Leon Battista Alberti, The Book of the Family

In contrast to Pico Della Mirandola, there's this shitheel.  On the one hand, the two men share a sense of freedom and possibility: both think that the individual chooses his own destiny, making them both precursors of bourgeois liberal individualism, with all its virtues and vices.  On the other hand, Alberti's so much more bourgeois that he ought to be outfitted with an anachronistic top hat and monocle and unleashed in a hedge maze that looks like the board from Monopoly.  I mean, he goes on about how one should marry for money and good breeding possibilities, how one should save one's pennies, how throwing the occasional party is a terrible expense but probably necessary if one wants to avoid the practical consequences of being seen as stingy, and so forth.  Pico Della Mirandola wants us to aspire to enlightenment.  Alberti just thinks we should use our freedom to make sure our 401(k)s are in good order.


Leonardo da Vinci, The Notebooks

When you look at da Vinci's sketchbooks, you marvel at the audacity of the man.  When you read his notebooks, you recoil a little at his insecurity and defensiveness.  He's defensive about being a painter, and makes a point of saying that people who despise paintings can't really love philosophy or nature (so there, you snobs!), and he's always drawing attention to what he thinks others may consider his shortcomings ("Even though I may not... be able to quote other authors...", say, or "I am fully conscious that, since I am not a literary man, certain presumptuous persons will think it proper to despise me, alleging that I am not a man of letters").  Maybe it's good to have one's sense of Leonardo's grandeur decreased a little, given how he's become something like a figure for genius itself.  Maybe not.  If you don't want to have that sense of grandeur decreased, though, I'd say stick to the sketchbooks.

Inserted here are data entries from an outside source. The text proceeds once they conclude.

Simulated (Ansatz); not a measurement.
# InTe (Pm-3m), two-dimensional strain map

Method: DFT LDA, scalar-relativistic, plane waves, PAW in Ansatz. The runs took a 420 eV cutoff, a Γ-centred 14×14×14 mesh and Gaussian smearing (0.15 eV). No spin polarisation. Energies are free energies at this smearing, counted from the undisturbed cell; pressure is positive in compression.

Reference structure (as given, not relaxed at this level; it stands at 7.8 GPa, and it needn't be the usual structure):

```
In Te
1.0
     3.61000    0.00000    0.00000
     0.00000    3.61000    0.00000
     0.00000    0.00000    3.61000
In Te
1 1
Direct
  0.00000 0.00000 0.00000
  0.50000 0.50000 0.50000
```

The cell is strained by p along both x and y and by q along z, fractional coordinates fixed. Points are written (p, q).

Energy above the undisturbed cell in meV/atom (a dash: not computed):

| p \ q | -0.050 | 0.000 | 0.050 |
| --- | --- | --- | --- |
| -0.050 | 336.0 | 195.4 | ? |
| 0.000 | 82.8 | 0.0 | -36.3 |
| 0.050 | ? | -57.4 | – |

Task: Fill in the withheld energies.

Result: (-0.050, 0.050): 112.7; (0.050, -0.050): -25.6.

Baldesar Castiglione, The Book of the Courtier

This is just great.  Not all the bits about how a courtier ought to know how to ride but not to juggle (the first impresses the peons with one's martial prowess, the second just makes one look too eager to please).  And not the bits about ladylike behavior or the how writers are greater than warriors because they make warriors' deeds immortal and therefore more real (a point Oscar Wilde steals for "The Critic as Artist").  Those are okay, and one gets, in the fine Platonic symposium of Castiglione's various characters, a sense of the man's wit, urbanity, and charm.  But the real jewel here is a grand speech near the end about the nature of love.  It's really a riff on what Dante had to say in the parts of the Vita Nuova where he describes meeting Beatrice, and feeling his earthly love climb higher to a kind of mystical love of the divine.  I want to quote about 2,000 words of the thing, but let's just go with this instead:

I say, then, that according to the definition of the ancient sages love is naught but a certain desire to enjoy beauty; and as desire longs only for things that are perceived,perception must needs always precede desire.... Therefore nature has so ordained that to every faculty of perception there is joined a certain faculty of appetite.... But speaking of the beauty we have in mind, which is that which is seen in bodies and especially in faces, and which excites this ardent desire that we call love, — we will say that it is an effluence of divine goodness, and that although it is diffused like the sun's light upon all created things, yet when it finds a face well proportioned and framed with a certain pleasant harmony of various colours embellished by lights and shadows and by an orderly distance and limit of outlines, it infuses itself therein and appears most beautiful... like a sunbeam falling upon a beautiful vase of polished gold set with precious gems. Thus it agreeably attracts the eyes of men, and entering thereby, it impresses itself upon the soul, and stirs and delights her with a new sweetness throughout, and by kindling her divine goodness excites in her a desire for its own self…. Love gives the soul a greater felicity; for just as from the particular beauty of one body it guides her to the universal beauty of all bodies, so in the highest stage of perfection it guides her from the particular to the universal intellect. Hence the soul, kindled by the most sacred fire of true divine love, flies to unite herself with the angelic nature, and not only quite forsakes sense, but has no longer need of reason's discourse; for, changed into an angel, she understands all things intelligible, and without veil or cloud views the wide sea of pure divine beauty, and receives it into herself, and enjoys that supreme felicity of which the senses are incapable.

That's the stuff.  It captures the Renaissance's neoplatonic love of a transcendent divinity, and also the love of the physical world and its beauty, suddenly respected by those concerned with the intellectual and the spiritual.  Certainly there were some dubious things the Renaissance brought us—the self-serving acquisitiveness of Alberti, the preening insecurity of da Vinci, the shifty-eyed calculation of Machiavelli.  But it also gave us the worldliness and skepticism of Guicciaridi, the existential, spiritual ambition of Pico Della Mirandola, and this—the strange, poised balance of physical and spiritual love.